### Context

My question is about the "proof of claim" on page 84 of Goresky and MacPherson's "Intersection Homology II". For ease of reading, here's the claim:

Claim:Suppose $X$ is a topological pseudomanifold$^*$ and $\mathbf A^\bullet$ is a topologically constructible$^*$ complex of sheaves on $X$. For any $x\in X$ there is a neighborhood basis $U_1\supset U_2\supset U_3\supset\ldots$ such that for each $i$ and $m$, the restriction map $$H^i(U_m; \mathbf{A}^\bullet) \to H^i(U_{m+1}; \mathbf{A}^\bullet)$$ is an isomorphism.

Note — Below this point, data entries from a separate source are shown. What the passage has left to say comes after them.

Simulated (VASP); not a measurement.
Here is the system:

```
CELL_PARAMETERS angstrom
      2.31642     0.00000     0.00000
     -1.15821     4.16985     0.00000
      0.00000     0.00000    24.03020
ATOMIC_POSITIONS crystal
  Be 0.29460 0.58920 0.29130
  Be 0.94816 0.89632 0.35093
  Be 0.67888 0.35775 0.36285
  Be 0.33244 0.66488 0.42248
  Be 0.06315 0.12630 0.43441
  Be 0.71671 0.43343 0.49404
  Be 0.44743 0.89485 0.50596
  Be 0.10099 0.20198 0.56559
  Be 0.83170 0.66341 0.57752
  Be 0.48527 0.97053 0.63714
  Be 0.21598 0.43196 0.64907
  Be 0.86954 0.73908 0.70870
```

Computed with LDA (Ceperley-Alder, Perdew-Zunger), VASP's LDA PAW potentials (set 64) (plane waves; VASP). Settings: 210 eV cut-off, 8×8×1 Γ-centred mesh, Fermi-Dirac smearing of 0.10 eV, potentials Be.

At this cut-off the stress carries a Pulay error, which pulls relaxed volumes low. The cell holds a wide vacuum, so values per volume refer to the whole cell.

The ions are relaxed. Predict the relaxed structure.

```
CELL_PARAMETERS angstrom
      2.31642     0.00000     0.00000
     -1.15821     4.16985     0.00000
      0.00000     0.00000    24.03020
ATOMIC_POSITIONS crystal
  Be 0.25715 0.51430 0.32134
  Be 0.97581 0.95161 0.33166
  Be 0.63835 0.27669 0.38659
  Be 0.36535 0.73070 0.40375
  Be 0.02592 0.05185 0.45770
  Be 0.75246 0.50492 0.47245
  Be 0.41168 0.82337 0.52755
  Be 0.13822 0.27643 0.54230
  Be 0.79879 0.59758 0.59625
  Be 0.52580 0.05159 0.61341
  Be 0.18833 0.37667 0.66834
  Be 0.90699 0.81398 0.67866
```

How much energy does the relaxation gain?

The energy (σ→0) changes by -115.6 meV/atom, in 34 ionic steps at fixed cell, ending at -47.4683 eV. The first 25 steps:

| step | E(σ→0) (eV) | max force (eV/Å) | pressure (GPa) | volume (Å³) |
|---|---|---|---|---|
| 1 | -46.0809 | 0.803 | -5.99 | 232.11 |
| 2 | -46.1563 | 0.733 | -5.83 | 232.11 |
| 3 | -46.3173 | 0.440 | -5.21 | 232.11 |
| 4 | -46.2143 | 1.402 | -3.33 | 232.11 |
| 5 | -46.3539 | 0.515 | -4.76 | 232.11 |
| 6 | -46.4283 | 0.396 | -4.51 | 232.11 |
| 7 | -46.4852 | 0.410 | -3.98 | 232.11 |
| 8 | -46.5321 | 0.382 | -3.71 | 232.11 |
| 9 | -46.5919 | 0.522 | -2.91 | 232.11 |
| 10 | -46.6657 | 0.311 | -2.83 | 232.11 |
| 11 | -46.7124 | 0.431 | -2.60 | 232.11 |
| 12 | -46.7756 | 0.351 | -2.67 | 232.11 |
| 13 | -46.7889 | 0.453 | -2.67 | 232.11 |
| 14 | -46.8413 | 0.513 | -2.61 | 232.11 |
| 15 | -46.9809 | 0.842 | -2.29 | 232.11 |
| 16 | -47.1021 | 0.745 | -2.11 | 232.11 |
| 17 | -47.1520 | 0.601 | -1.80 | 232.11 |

$^*$ See [$\S$1.1 and $\S$1.4, loc. cit.] for the definitions of topological pseudomanifold and topologically constructible.

### My Question

The only part of the proof I'm having issues with is the very beginning, where the authors construct the neighborhood basis itself. They start by choosing a distinguished neighborhood $N\cong \Bbb R^i\times \operatorname{cone}^\circ(L)$ of the point $x$. They then consider the join $Y=S^{i-1}*L$ and assign it a stratification. I'm OK so far. However, they then say, "Choose a stratum preserving homeomorphism $\psi\colon \operatorname{cone}^\circ(Y)\to N$ with $\psi(\text{vertex})=x$."

Question:(1) Why are $\operatorname{cone}^\circ(Y)$ and $N$ homeomorphic, and (2) why does there exist a stratum preserving homeomorphism (with $\psi(\text{vertex})=x$) between them?